BY Barbara Jenner in Reviews | 10 MAR 16
Featured in
Issue 23

Josef Frank

MAK Wien, Austria

B
BY Barbara Jenner in Reviews | 10 MAR 16

MAK-Ausstellungsansicht, 2015, JOSEF FRANK: Against Design, MAK-Ausstellungshalle © MAK/Aslan Kudrnofsky

Against Design is the title of the extensive retrospective at MAK—Austrian Museum of Applied Arts/Contemporary Art in Vienna dedicated to the architect, designer and progressive thinker Josef Frank. It’s provocative for sure, but it’s also timely and apt, because Frank’s designs for buildings and interiors are characterized by a rejection of dogma and a rigidity of structure and order. In his speeches and seminars, Frank consistently spoke out against the uniform sameness of modernism and advocated diversity and freedom in design. ‘Striving for total simplicity’, as the journalist Hedvig Hedqvist quotes him, ‘becomes pathetic. It’s pathetic that everything has to be the same, with no room for variation. The same goes for the desire to organize people and force them to become one big homogenous mass.’ 

Frank, who was born in 1885 to a middle-class Jewish family in Vienna, left the city in 1933 to escape the worsening political situation in Austria. In Sweden, he began working for the furniture manufacturer Svenskt Tenn under the artistic direction of Estrid Ericson, who stood for an upper middle-class culture of home décor. It was an extremely productive time that gave rise to numerous furniture and textile designs, for instance the blue-and-white Granatäpple and Orange rug designs that were minimal in color. By the 1960s and 70s, however, Frank was all but forgotten. It was only in the 1980s that he was rediscovered in the wake of postmodernism and a new demand for the decorative and sensuous. His ideas about comfort, nature and its connection to people and living spaces, chance, and process, as well as his playful relationship to historical epochs and styles provided a perfect departure point for bidding goodbye to the rational minimalism and rigid functionalism of modern architecture. 

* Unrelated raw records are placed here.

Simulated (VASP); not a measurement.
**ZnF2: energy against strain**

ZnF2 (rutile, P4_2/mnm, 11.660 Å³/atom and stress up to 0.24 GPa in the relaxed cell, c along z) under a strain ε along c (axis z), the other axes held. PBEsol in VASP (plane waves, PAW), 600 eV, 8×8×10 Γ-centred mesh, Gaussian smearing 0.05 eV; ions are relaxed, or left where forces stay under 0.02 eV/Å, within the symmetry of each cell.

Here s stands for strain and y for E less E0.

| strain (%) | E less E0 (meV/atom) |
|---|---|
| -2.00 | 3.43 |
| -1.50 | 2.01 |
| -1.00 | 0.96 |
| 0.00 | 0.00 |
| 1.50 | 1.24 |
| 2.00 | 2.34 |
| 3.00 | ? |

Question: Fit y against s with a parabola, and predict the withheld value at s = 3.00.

In this vein, Frank’s formal language went against the rules of orderly juxtaposition: windows on building façades were frequently arranged not in regular rows, but according to their own rhythm, often interrupted by round portholes, for instance on the street side of the Beer House, which he built in Vienna in the 1920s together with Oskar Wlach. On the other hand, his textile designs are dominated by floral shapes that are often surprisingly naturalistic, even where abstracted through combinations of bold colour. His patterns Teheran and Brazil, both from his period of exile in New York (1941–46), have an almost uncanny psychedelic effect. On the other hand, Manhattan, one of Frank’s best-known textile patterns, is based on New York City’s grid street structure. Ribbons of text wind around sections of a map, while the geometric structures that give rise to the form and framing are juxtaposed with organic forms; the resulting pattern takes on a lightness that nearly floats. 

The exhibition is rife with Frank’s many textile and pattern designs – original painted designs on curtains and wallpaper, coverings for a range of upholstered furniture, and on a large panel that provides orientation for the viewer. A glass case contains two of the wooden printing models, together with two digitized notebooks on iPads. In addition, oversize photographs, most of them black and white, provide a peek into the living areas of the projects Frank realized, including the Werkbund Estate in Vienna, which Frank’s professional colleagues at the time strongly criticized for its wild mixture of various different patterns on the drapes and upholstered furniture. Liveliness and variety were important to Frank; he remained skeptical of austere as of rigidly overdesigned furniture sets. A declared socialist, he was committed to public housing, designing buildings that featured a compact living space with access to small gardens. As a founding member of the Vienna Werkbund, Frank was responsible for building the first Werkbund Estate in Hietzing. 

The exhibition at the MAK presents a little of all. In an urge to show the viewer the versatility of this architect and designer, however, the very thing that makes Frank’s life work so special is what seems to have gotten lost: the impulse to defy boundaries and stake out new possibilities. Everything here is neatly subdivided into categories. The exhibition architecture unfolds in a manner similar to an archive, with the chairs presented in a row, followed by a section for tables and vitrines. Building projects that have been realized are reserved for one area, sketchbooks for another, and the textile designs are hung next to one another as drapes. Curator Sebastian Hackenschmidt and guest curator Hermann Czech arranged Frank’s many-layered work along a pre-determined path. Granted, they do this in a way that makes the work accessible in its full breadth, an achievement in itself. In the same breath, however, they take away Frank’s tactile freshness and chance magic.